A sensible characterization of mode, median, and mean

Often “types of data” are introduced all together, and then “measures of central tendency” are introduced all together. For “types of data” I mean nominal, ordinal, and numeric (leaving aside interval vs. ratio). For “measures of central tendency” I mean mode, median, and mean.

A common response to this exposition, even if median is justified with reference to skew, is that mode is a stupid thing and its inclusion in the list is almost insulting.

A much nicer exposition would introduce each type of data together with the “measure of central tendency” that is in some sense the best you can do for that type of data.

With nominal data the best you can do is frequency counts. Mode reports the most common thing. The mode of an election is (often) the winner. This is useful.

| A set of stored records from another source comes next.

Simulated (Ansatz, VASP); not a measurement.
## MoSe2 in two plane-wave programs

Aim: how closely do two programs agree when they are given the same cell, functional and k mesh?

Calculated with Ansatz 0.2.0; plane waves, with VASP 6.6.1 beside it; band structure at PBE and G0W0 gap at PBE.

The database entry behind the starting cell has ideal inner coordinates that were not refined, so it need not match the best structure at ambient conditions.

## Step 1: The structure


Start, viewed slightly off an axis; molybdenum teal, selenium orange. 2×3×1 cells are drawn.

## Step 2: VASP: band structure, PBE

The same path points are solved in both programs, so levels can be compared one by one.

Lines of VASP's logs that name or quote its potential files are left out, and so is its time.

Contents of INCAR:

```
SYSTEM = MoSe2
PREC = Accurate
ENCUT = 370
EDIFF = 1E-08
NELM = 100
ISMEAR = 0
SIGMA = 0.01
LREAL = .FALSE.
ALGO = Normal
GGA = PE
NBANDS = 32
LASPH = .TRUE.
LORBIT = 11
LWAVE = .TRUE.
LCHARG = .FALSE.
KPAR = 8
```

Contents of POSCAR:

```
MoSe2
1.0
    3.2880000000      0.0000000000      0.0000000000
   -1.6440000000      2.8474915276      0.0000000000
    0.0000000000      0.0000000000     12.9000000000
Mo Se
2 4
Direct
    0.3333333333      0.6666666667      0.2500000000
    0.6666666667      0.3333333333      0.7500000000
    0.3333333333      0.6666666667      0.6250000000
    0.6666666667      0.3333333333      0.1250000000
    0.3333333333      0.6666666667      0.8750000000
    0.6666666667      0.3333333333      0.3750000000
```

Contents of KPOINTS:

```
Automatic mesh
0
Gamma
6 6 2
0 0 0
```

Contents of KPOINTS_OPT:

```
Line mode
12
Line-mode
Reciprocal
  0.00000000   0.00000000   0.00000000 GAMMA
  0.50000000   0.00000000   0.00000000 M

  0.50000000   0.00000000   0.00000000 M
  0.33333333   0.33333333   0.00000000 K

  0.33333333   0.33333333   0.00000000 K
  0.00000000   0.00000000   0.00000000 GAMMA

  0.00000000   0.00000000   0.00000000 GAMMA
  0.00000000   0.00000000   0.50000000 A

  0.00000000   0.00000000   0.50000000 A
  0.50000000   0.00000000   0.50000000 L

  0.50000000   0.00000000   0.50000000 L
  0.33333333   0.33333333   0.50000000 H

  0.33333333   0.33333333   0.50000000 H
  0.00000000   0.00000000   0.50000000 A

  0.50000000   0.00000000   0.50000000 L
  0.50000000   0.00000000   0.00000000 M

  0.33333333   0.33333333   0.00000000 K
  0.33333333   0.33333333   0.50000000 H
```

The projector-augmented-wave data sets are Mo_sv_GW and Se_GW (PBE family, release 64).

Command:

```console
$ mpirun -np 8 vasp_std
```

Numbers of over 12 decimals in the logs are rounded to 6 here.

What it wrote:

With ordinal data you can do better by putting everything in order. Now even if there are 8 A’s, 6 B’s, and 7 C’s, still B is more representative for its middle-ness.

Finally with numeric data you can take the mean, and you may want to or you may not want to, but people often do and they may well be right to.

Described this way, the types of data and the ways of measuring them have a pleasant pattern – an organized relationship that gives every part more meaning.

Intro statistics textbook authors, you may update your texts! (Do any already point this out? I don’t recall ever seeing it written.) (Also, I don’t particularly like the term “measure of central tendency” so I keep it in scare quotes throughout.)

5 thoughts on “A sensible characterization of mode, median, and mean”

1. Japheth Wood says:

Very nice! I haven’t thought of it this way, but this organizes “measure of central tendency” with data type in a very pleasing way.

2. Back to Basics | clioviz

3. A sensible characterization of mode, median, and mean | clioviz

4. Reading Bayesian Data Analysis has made me think about the usefulness of mode when dealing with probability distributions, where the peak (of a unimodal distribution, anyway) may not be the median or the mean of the distribution, but it is the mode. It feels natural to talk about the peak of the distribution, and thinking of it as the mode rather than the place where the derivative of the distribution function is equal to zero is very pleasant.